Lesson 6.2
The Embedding Cache
Embedding costs time and money, and the same queries and passages repeat. Cache them, and you skip the work on a hit.
A sticky note with the answer already on it.
Imagine someone keeps asking you the same arithmetic, "what is 47 times 12?" The first time you work it out. After that you scribble the answer on a sticky note and just read it off. You did the hard part once; every repeat is a glance.
Turning text into a vector (embedding it) is the arithmetic here. It is real work: the request goes to a model, the model runs, you wait and you pay. A cache is the sticky note. It is a small store that remembers "this exact text became this exact vector," so the next time you see that text you read the vector off instead of recomputing it.
Keyed by the text, checked before the work.
The cache is keyed by the text itself. Before you call the embedding model, you ask the cache: "have I embedded these exact words before?" If yes, that is a hit, and you take the stored vector and skip the model call entirely. If no, that is a miss, you do the work, and you write the result into the cache so the next identical request is a hit.
hit text is in the cache → read the vector, skip the model. Microseconds.
miss not in the cache → call the model, store the result, then continue. The full cost, once.
The key has to be exact. "reset my password" and "Reset My Password" are different keys unless you normalize the text first (lowercase it, trim the spaces). How aggressively you normalize is a trade: looser keys catch more hits but risk treating two genuinely different questions as one.

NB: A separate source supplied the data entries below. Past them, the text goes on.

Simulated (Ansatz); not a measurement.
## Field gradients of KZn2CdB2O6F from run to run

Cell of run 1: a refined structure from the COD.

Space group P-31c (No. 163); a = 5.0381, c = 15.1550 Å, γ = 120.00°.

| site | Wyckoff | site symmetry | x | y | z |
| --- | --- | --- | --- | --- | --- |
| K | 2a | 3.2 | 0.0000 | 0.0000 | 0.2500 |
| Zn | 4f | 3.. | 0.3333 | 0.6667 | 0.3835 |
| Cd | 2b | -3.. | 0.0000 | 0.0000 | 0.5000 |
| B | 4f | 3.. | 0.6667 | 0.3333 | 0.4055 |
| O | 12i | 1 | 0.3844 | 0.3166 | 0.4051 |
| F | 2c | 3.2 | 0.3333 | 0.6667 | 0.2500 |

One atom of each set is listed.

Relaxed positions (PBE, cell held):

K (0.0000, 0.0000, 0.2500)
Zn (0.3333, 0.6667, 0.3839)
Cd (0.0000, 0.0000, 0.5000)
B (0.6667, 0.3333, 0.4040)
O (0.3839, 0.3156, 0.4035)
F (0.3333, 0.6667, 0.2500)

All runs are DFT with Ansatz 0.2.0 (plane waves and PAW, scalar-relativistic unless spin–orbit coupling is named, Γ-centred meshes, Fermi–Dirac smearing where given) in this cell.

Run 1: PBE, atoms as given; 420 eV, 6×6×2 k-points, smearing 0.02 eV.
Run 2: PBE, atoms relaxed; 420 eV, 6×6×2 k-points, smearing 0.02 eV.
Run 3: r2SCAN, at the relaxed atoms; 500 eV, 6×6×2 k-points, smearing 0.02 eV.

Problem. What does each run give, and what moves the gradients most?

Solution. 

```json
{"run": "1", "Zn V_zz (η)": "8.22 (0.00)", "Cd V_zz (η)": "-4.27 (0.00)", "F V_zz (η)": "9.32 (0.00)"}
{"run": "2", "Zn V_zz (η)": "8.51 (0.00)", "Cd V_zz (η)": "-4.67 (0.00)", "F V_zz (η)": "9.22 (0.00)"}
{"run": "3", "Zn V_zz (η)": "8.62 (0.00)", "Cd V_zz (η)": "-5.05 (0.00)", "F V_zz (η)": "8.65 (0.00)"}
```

Two kinds of text, two timings.
There are two places embedding happens, and they cache differently.
The passages in your knowledge base are embedded once, at ingest, well before any user shows up. You chunk the documents, embed every chunk, and store the vectors in the index. That work never repeats per query. In a real sense the index is already a permanent passage cache: you do not re-embed a document just because someone asked a question.
The queries are different. They arrive live, and you have to embed each one before you can search. That is the embedding call sitting on the user's clock, inside the latency budget from the last lesson. The good news is that real queries are not random. A support bot hears "how do I reset my password?" and "where is my invoice?" over and over. Those hot queries repeat, so a query cache earns its keep fast.
A worked example.
Suppose, for illustration, embedding a query takes 90ms and 40 percent of your incoming queries are repeats of something asked recently (a 40 percent hit rate). On a hit you pay almost nothing, call it under a millisecond to read from memory. So the embedding stage costs 90ms on a miss and roughly 0ms on a hit.
Average that across 100 queries: 60 misses at 90ms and 40 hits at 0ms is 5400ms total, or about 54ms per query instead of 90ms. You shaved a third off the embedding stage on average, and you made fewer model calls, which is fewer dollars too. Push the hit rate up (more traffic, hotter queries) and the saving climbs with it.
A cache turns repeated work into a lookup. Passages are embedded once at ingest; queries get cached live, and because hot queries repeat, the hit rate (and the time and money saved) climbs with traffic.
You cannot keep everything.
A cache lives in limited memory, so it cannot hold every query forever. When it fills, it has to drop something to make room, which is called eviction. The common rule is to drop whatever was used least recently (the idea being that a query nobody has asked in a while is unlikely to come back soon). That keeps the hot, repeating queries in the cache and lets the one-off oddities fall out. You do not need to build a clever policy to start; "keep the recent ones, drop the stale ones" gets most of the benefit.
Key takeaways
A cache is keyed by the text: on a hit you skip the embedding call entirely and read the stored vector.
Passages are embedded once at ingest; queries are cached live, and because hot queries repeat the hit rate climbs with traffic.
Memory is finite, so a cache evicts what it has not used recently, keeping the hot queries and dropping the stale ones.